That few reported rapes result in prosecution is not in dispute (the party that benefited from the “antisemitism crisis” has slashed funding to both police and the court system while they have been in power, resulting in reduced resources and increased delays, as well as prisoners released who are a danger to the public). As already discussed, the mainstream media and major party politicians readily believe Jewish claims of antisemitism, especially if it is against anyone on the Left (less so if the antisemite is a Tory). The reason many people were reluctant to believe the claims about atrocities committed by Hamas and Palestinian irregulars in October 2023 is because they were being made by an oppressive, racist state that was already openly preparing for genocide; there is no comparison between a woman coming forward to report rape and any claim made in wartime atrocity propaganda.
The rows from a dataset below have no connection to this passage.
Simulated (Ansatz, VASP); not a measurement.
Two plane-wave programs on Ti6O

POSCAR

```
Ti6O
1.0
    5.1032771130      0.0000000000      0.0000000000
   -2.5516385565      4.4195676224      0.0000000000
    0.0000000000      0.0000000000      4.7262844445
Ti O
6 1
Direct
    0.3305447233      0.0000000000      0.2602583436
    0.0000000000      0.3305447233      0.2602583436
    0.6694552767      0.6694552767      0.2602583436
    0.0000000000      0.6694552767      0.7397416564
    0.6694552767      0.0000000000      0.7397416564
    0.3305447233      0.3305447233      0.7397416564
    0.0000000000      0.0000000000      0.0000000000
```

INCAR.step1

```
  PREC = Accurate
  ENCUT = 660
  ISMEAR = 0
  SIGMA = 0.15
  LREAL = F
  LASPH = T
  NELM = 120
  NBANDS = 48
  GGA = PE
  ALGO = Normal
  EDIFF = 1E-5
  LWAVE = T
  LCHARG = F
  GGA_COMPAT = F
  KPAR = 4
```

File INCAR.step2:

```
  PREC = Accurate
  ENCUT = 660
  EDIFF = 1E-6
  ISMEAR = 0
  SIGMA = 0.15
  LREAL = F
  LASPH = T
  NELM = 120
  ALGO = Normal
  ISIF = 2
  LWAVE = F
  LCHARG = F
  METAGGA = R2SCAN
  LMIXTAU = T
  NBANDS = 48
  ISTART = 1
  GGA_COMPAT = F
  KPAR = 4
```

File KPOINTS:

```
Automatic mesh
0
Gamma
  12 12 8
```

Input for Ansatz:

The Unherd article is an extract from an essay, Blindness, which appears in the most recent Jewish Quarterly in Australia, whose blurb brings us back to our opening theme: the silence on the Gaza genocide, on Israel’s oppression, on settler violence: 

This issue of The Jewish Quarterly explores the response of the left to the Hamas attacks in Israel of October 7 and the willingness of progressives to abandon values that they purport to represent. In this crucial essay, author and columnist Hadley Freeman examines the equivocations, contortions and hypocrisy displayed by elements of the left, including many who were unable to name, acknowledge or condemn the atrocities of Hamas. Freeman looks at the beliefs and mindsets that have swept across sectors such as universities, politics, media and the arts, and resulted in a fervour that blinds its adherents to the realities and complexities of history and justice.

Freeman and the editor of this publication write as if they have no idea of why people might not be that concerned about an atrocity that is alleged to have taken place seven months ago which is dwarfed both in numbers and in sheer brutality (documented both by the perpetrators and victims) by the genocide which followed. We would all be horrified if someone was raped and/or murdered in our neighbourhood, but if relatives of the victim then went on a killing spree against people of the same ethnic background as the attacker or who just live in his neighbourhood, we might well forget about the original crime quite quickly. Palestinians are an oppressed people who have been living under a jackboot since the 1970s, experiencing military and settler harassment, an unequal legal system consisting of military kangaroo courts and a regime of arbitrary imprisonment, unaccountable murders, capricious curfews and home invasions, water theft, crop vandalism and numerous other persecutions aimed at forcing them out of their country (and any Gaza Palestinian will remember all this from the period before 2005 when Gaza also had Jewish settlements). No middle-class white woman in the London or New York suburbs, Jewish or otherwise, least of all one with a cushy media job, who thinks they are ‘oppressed’ really knows the meaning of the word.